My first reaction to Richard Donner’s movie, second to ‘Nat’s Best Shot series is back! Yay!’ is that I have now learned where that hipster singer’s name comes from, assuming of course that all musicians get their names out of thin air unless stated or informed of otherwise. And fortunately, the movie Ladyhawke isn’t as bad as the electro-whaetever musician. Little Boots is better.

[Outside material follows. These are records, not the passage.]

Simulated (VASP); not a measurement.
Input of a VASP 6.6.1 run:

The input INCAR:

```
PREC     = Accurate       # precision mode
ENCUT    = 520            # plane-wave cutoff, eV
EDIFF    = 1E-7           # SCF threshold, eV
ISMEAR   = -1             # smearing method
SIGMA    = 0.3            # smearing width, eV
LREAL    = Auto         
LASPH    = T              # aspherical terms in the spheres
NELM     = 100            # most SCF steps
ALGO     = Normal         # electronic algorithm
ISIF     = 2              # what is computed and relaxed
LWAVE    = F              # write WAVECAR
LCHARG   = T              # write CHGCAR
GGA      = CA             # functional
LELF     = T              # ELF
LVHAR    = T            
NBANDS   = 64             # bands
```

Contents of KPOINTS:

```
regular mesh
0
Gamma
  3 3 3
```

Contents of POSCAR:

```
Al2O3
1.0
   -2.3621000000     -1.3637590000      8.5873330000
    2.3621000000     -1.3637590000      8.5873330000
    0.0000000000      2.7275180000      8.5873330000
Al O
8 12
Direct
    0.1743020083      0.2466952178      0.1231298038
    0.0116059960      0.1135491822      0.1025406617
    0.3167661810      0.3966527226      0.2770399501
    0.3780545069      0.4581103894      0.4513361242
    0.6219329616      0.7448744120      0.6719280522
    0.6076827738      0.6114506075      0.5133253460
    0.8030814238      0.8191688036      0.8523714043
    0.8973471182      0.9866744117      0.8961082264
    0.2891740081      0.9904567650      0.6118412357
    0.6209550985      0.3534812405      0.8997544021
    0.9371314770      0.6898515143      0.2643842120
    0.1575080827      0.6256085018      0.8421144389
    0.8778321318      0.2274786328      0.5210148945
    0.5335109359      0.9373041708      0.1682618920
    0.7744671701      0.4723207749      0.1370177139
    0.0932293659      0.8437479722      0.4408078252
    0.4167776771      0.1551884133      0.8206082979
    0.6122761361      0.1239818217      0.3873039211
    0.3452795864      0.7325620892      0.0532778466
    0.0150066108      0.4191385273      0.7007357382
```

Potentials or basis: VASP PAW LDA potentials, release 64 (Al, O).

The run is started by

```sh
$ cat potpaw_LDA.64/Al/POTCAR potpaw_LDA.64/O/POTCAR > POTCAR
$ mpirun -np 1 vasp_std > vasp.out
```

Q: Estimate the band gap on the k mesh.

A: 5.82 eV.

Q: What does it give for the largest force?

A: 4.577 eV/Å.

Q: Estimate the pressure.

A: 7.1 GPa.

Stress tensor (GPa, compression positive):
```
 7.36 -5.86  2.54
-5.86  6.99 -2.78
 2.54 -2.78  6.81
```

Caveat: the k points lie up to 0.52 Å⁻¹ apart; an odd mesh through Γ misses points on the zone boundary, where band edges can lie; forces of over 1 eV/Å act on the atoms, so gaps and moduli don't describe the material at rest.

An actor’s blocking and personality changes an image in a movie despite of how the camera sticks to the same frame boundaries. This shot of a dirty wall and a hand desperately trying to stick out comes after one that shows three men getting hanged. The first thing that comes to my mind is that this man faced another execution, of getting cemented within a wall or something, suggesting a brutality that the movie might have. It cuts to a scene when knights search for an imprisoned Philippe Gaston to be hanged next and it cuts back to the same muddy surface we see earlier.
And then we realize that it’s just Cooter Burger breaking out of that wall and we realize that he and we are just going to be fine. We see and hear Matthew Broderick’s luminous face and first words – comparing his current state to that of ‘escaping mother’s womb.’ Despite his and everyone else’s wobbly accents, he brings whimsy and youthful physicality to a movie that we’ll discover is anachronistically yet enjoyably cartoony, a Medieval adventure story viewed under a modern lens and a good God soundtrack.
Those are my favourite shots although there were many from which to choose, the movie simultaneously bringing my tendencies to compare the natural compositions with Brueghel, which is coincidental because Philippe’s unlikely road buddy in the cursed Navarre is played by Rutger Hauer, who will eventually play the painter three decades later. Other shots and the colour within them also remind me of Cezanne, Powell, Poussin and Cameron although the silhouettes makes a Western trope into its own thanks to cinematographer Vittorio Storaro. The movie also features Michelle Pfeiffer as the titular love interest Ladyhawke/Isabeau and Alfred Molina as Cesare, a man who works for the three characters’ common and blasphemous enemy.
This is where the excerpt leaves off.